In the past, the market viewed Yageo based on the pricing of standard MLCCs, which were "commodities" whose prices depended on supply and demand, with price competition being the norm. However, if you carefully dissect Yageo's current revenue structure, you'll be surprised to find: the proportion of standard MLCCs has significantly decreased (down to only about 20%), replaced by a group of high-end special forces named "Kemet" and "Pulse."

These two acquisitions were critical turning points in Yageo's transformation:

1. Acquisition of Kemet: Acquired the world's leading "Tantalum Capacitor" technology and the entry ticket to high-end automotive customers in Europe and America (such as Tesla, Bosch).
2. Acquisition of Pulse: Completed its portfolio with high-end "Magnetics" and antenna technology, directly entering the 5G and server power supply markets.

This means that when Quanta or Hon Hai assemble GB200 racks, Yageo no longer sells them a few cheap ceramic capacitors, but a "full suite of high-end passive components" including tantalum capacitors, high-end inductors, and resistors.

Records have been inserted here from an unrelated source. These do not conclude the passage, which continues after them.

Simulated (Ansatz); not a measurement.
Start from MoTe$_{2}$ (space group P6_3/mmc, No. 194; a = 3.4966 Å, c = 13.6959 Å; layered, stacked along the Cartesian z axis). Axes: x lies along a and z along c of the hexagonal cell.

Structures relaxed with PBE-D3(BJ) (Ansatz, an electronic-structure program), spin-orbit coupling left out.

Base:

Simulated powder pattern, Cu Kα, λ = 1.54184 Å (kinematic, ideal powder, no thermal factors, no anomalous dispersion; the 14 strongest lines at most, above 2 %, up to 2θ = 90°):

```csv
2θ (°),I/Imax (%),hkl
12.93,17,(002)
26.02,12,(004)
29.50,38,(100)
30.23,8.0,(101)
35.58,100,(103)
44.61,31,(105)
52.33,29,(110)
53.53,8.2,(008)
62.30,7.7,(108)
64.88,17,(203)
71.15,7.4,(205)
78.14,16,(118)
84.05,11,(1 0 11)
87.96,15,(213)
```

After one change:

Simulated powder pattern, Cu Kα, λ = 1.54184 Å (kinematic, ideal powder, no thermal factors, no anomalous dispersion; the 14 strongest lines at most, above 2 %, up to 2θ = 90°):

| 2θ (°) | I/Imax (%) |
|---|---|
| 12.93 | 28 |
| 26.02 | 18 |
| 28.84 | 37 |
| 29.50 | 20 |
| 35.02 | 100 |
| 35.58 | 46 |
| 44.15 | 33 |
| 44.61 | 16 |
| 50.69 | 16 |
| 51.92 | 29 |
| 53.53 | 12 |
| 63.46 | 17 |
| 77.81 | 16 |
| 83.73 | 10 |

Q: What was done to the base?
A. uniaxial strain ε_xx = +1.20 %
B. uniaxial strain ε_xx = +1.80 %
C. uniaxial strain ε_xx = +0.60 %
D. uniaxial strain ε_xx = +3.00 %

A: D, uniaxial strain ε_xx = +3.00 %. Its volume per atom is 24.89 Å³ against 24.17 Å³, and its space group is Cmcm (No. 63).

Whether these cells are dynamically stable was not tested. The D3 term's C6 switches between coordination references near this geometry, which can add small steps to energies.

💎 Tantalum Capacitors: The Stable Cornerstone of AI Computing Power

Why are we specifically discussing "Tantalum Capacitors"? Because they are the most underestimated strategic material in AI servers.

While conventional MLCCs (ceramic capacitors) are inexpensive, they have two fatal weaknesses:

1. Piezoelectric Effect: Generates noise (audible hum) under high-frequency vibration.
2. Temperature Dependence of Capacitance: Capacitance degrades at high temperatures.

Tantalum capacitors (especially high-end Polymer Tantalum capacitors) completely lack these issues. Their capacitance is extremely stable, their lifespan is exceptionally long, and they produce no noise. In the environment of AI servers, which operate 24/7 with drastic temperature fluctuations, tantalum capacitors are the crucial stabilizing force ensuring "absolute voltage stability."

More critically, this is a "seller's market." Tantalum is a rare metal with extremely limited global production capacity. Kemet, as the dominant player in global tantalum capacitors, holds a very high market share. According to our think tank's investigation of the supply chain, as AI servers demand near-exacting levels of stability, demand for high-end tantalum capacitors is exploding. This is not a question of "whether you can haggle on price," but "whether you have the goods."

📈 Fundamental Change in Pricing Logic (Pricing Dynamics Change)

This is the core insight of this report. For the past thirty years, the iron rule of the passive component industry has been: "Annual Price Decline." Customers would demand a 3% to 5% cost reduction every year; it was destiny.

However, under the AI wave of 2026, this iron rule is being broken.

We are observing an astonishing phenomenon: within Yageo's product lines, high-end resistors, magnetics (inductors), and tantalum capacitors are initiating a "Multi-year Pricing Uplift" cycle. Why?

1. Extremely High Technical Barrier: AI uses precision resistors and special magnetic materials that second-tier manufacturers cannot produce.
2. Capacity Crowding-out Effect: Manufacturers are shifting all production capacity to high-margin AI products, leading to a tightening supply of traditional high-end products.

Yageo now possesses tremendous leverage. When AI customers line up with cash for products, Yageo is no longer a supplier passively accepting price cuts; it is a strategic partner with "pricing power." Institutional investors have begun to re-evaluate Yageo, no longer treating it as a cyclical stock with a P/E ratio of only 8, but assigning it a valuation closer to international giants (such as Vishay, TE Connectivity) of 15 times or even higher.

🛡️ Magnetics: Pulse's Invisible Firepower

Finally, don't forget the inductor war we mentioned in the previous chapter (6-2-3). Yageo's subsidiary Pulse, though not as famous as Kuen-Chun, is an absolute invisible champion in the field of networking and power magnetic components.

With the surge in demand for TLVR (Transformer-Like Voltage Regulator) inductors and high-frequency filters for AI servers, Pulse's high-end magnetic components have become the fastest-growing dark horse in Yageo's financial reports. This is also why we say Yageo has undergone a "qualitative change": it holds Kemet's capacitors in its left hand and Pulse's inductors in its right. On the Bill of Materials (BOM) for AI motherboards, Yageo is now capable of capturing 40% or even 50% of the share!